Hollywood's 'movie brats' -- a status report
New York
Not long ago, the ''movie brats'' were the great hope of Hollywood - the new breed of young, energetic, film-school types who were itching to lead the movies into a new age of high-tech, high art, and high profits.
How goes the campaign? Results vary from one whiz kid to another.
Steven Spielberg is the king, with hits ranging from ''Jaws'' to ''E.T. the Extra-Terrestrial.'' Martin Scorsese is doing well, winning praise for ''The King of Comedy'' and other pictures. George Lucas is riding high, with Chapter 3 in the ''Star Wars'' saga - ''Return of the Jedi'' - due next month.
Less happily, recent efforts by George Milius and John Landis have fallen short of expectations. And the ambitious Michael Cimino, once the prodigy of ''The Deer Hunter,'' has kept a low profile since the disaster of ''Heaven's Gate,'' although he is working on a new picture.
In the middle, hovering between success and failure, is the original movie brat: Francis Ford Coppola. The latest pictures to emerge from his Zoetrope Studios, ''The Outsiders'' and ''The Black Stallion Returns,'' are a far cry from the ''Godfather'' films and ''Apocalypse Now.'' They show Coppola working hard. But they indicate no clear direction for his future, either as an artist or as honcho of the financially troubled Zoetrope kingdom.

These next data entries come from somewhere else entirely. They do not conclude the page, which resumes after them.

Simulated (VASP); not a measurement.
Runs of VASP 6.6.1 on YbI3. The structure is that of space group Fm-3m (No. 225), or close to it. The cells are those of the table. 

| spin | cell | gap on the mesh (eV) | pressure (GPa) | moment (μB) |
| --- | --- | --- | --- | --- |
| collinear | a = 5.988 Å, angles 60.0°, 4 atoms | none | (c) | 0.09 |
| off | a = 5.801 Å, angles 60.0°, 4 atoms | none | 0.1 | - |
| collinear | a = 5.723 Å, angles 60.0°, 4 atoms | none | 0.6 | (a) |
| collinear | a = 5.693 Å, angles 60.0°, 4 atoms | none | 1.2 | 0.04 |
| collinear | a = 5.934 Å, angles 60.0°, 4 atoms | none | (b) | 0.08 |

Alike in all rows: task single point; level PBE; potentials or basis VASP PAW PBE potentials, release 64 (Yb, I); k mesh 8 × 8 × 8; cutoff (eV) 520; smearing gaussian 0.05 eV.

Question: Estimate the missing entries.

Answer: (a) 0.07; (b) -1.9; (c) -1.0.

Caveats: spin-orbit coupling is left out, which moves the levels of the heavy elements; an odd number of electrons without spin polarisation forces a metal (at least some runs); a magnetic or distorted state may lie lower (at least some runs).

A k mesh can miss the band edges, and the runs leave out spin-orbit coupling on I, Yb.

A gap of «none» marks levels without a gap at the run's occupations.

If any theme unites these Hollywood whiz kids, it's the difficulty of joining personal expression with big money and flashy show-biz traditions. Each of the ''movie brats'' now out of favor was harmed, directly or indirectly, by an attempt to join ''personal'' themes or styles with lavish production values - be it the ''The Wind and the Lion'' from Milius, ''The Blues Brothers'' from Landis , or ''Heaven's Gate'' from Cimino.
By contrast, the success of a Spielberg, a Lucas, or a Scorsese grows partly from a talent for meshing personal conviction with the lavish touches Hollywood loves. Whatever the worth of an ''E.T.'' or a ''Star Wars'' or a ''Raging Bull, '' it's clear their creators believed in them deeply - and kept their visions intact, even while using the movie industry's potentially overwhelming technical and financial resources.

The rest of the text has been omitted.